|Assad said a government which killed it own people would have to be “led by a crazy person” [Reuters]|
Syrian President Bashar al-Assad has denied that he ordered the deadly crackdown on the country’s almost nine-month uprising, saying that he is not in charge of the country’s security forces blamed for the deaths of thousands of people.
In an interview aired on Wednesday by the US broadcaster ABC, Assad said he had not given security forces a command “to kill or be brutal”.
“They’re not my forces,” Assad responded when asked if Syrian troops had cracked down too hard on protesters.
“They are military forces [who] belong to the government. I don’t own them. I’m president. I don’t own the country. No government in the world kills its people, unless it is led by a crazy person.”
However, in his role as president, Assad is officially the commander of Syria’s armed forces, which have reportedly used tanks, heavy weaponry, plain-clothed armed groups, and snipers to besiege dissidents in residential areas across the country.
After the interview aired, Jihad Makdissi, a Syrian foreign ministry spokesman, said that Assad wanted to make the point that the army was not his personal “militia”.
The United Nations estimates that more than 4,000 people have died in Syria since March as a consequence of the uprising and the subsequent crackdown.
As a result of the brutality, up to 25,000 members of Syria’s security forces are estimated to have defected to the opposition and have taken up arms to protect civilians from the crackdown.
Tens of thousands of protesters and dissenters have been imprisoned by Syrian authorities since the uprising began in March, according to rights groups.
But Assad insisted he still had the support of the Syrian people and downplayed the violence against civilians by blaming it on “mistakes committed by some officials”.
Assad’s government blames “foreign plotters” for being behind the nationwide unrest.
Assad claimed that most of the people who have died in the unrest so far were his own supporters and troops, killed by what his government calls “armed thugs”.

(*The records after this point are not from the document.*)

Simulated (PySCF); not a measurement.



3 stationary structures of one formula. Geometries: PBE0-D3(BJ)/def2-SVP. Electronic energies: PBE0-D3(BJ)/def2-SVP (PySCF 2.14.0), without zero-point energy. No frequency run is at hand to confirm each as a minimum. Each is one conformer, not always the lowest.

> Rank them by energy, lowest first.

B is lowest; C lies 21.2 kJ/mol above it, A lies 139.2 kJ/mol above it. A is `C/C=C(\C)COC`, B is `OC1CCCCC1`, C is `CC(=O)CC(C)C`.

He asserted that “the majority [of Syrians] are not against” him.
“The only thing that you could be afraid of as president,” he said, “is to lose the support of your people.”
Regarding the charges that he is acting like a dictator, Assad said: “We never said we are a democratic country […] It takes a long time, it takes a lot of maturity to be full fledge democratic country, but we are moving [in] that direction.”
Al Jazeera’s Rula Amin, reporting from Beirut in neighbouring Lebanon, said: “[Assad] insists he is confronting not peaceful protesters, but foreign plotters who want to destroy Syria and undermine it.”
“It is not surprising that he is saying that, but that he’s saying it after almost nine months of continued, unstoppable protests,” she said.
“Despite the brutal crackdown that the government has used, the wave of protests has not stopped.”
The United Nations recently released a report blaming the Syrian government for ordering crimes against humanity in its bid to crush the protest movement.
When asked about the allegations of rampant violence and torture of protesters, including children, by Syrian authorities, Assad replied: “Who said the United Nations is a credible institution?”
“I did my best to protect the people so you cannot feel guilty when you do your best. You feel sorry for the life that has been lost but you don’t feel guilty when you don’t kill people,” he said.
Confronted by his interviewer on allegations of children being tortured, Assad said: “To be frank with you, Barbara, you don’t live here.
“Every ‘brute reaction’ was by an individual, not by an institution, that’s what you have to know,” Assad said.
“There is a difference between having a policy to crack down and between having some mistakes committed by some officials. There is a big difference.”
Responding to the interview, Mark Toner, US state department spokesman, said Assad was trying to escape responsibility for the crackdown.
“I find it ludicrous that he is attempting to hide behind some sort of shell game but also some sort of claim that he doesn’t exercise authority in his own country,” Toner said.
Assad has responded to protests with promises of political reform and greater freedoms in Syria, but many activists doubt that they will bring real change as the government continues its crackdown.
“The government did take certain measures for reform. They have lifted emergency law and are going to have local elections in the coming days,” our correspondent said from Beirut.
“But for protesters on the ground, it is not enough. They want real change, they want democracy, the rule of law, they want more freedoms, no more corruption and they don’t want Mr Assad to rule over them any more.”